Finally, generation and leadership renewal were added to the list of definitions. “We must ensure leaders do not burn out. We must take care of leaders. Leadership that drains leaders dry will not last.” The sentiments apply equally well to the Zimbabwean leadership, where the issue is: Can the ruling party that is displaying all the signs of both succession phobia and fatigue rise to the occasion and deploy, albeit belatedly, sustainable leadership able to implement leadership succession, both in the party and in the country?
The jury on that may still be out. Unlike for China, there seems to be no shared enduring vision as factional positions on the indigenisation and Economic empowerment Act have emerged, of all places, in Cabinet. Neither is there one vision on how to have executed or to conclude the land reform programme. There is none too on fiscal management or on the country’s direction to, and policy on international relations. On issues critical to economic recovery, it seems to be the proverbial case of every donkey loves to hear itself braying.

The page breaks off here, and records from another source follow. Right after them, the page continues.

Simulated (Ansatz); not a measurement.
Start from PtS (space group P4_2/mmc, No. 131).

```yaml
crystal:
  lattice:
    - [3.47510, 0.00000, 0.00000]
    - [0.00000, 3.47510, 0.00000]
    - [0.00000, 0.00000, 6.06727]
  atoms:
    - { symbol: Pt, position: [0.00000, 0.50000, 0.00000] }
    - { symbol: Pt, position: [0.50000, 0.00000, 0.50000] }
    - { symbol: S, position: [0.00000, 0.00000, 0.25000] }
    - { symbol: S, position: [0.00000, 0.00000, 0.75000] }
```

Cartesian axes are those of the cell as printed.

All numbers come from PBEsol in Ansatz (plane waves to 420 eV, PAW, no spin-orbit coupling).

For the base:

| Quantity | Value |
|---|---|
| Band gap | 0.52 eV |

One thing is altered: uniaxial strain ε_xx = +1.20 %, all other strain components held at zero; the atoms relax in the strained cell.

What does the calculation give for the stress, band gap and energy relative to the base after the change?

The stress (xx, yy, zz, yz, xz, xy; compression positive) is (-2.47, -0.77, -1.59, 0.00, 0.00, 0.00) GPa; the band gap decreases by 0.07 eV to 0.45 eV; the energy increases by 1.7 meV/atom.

Inevitably, under the circumstances, there is no shared leadership. There is no evidence of sustainable leadership or signs of leadership renewal. Rather than social entrepreneurship driving strategy, the “love of money — the root of all evil” — may be the primary motivation in most politicians’ minds. It could not be more different from the Chinese model of the past three decades, or contemporary Western models. The debilitating post-Soviet Russia oligarchic model and the equally catastrophic South Africa BEE (Black Economic Empowerment) model, both prone to abuse, seem regrettably, to be the chosen, albeit rogue, beacons.
The Chinese, like the West, took to heart the seven principles of leadership as enunciated by Hargreaves and Fink. Strategy is clear, simple and unifying. It stands scrutiny by academics and critics. It delivers positive social change. The leadership’s position on social entrepreneurship “matters, spreads and lasts”. Li, the Chinese Prime Minister, says the strategy has remained the same over the past 30 years. It rallies around reform, openness and international co-operation, underpinned by innovation. For America, President Barack Obama is likely to put innovation first, followed by the others. The future of America, according to the US President, “depends on fixing (reforming/transforming) our politics”.
Globally, the keys to progress are basically the same. The presence or absence of a shared vision and sustainable leadership is what make the difference. Without a unifying vision, the people perish.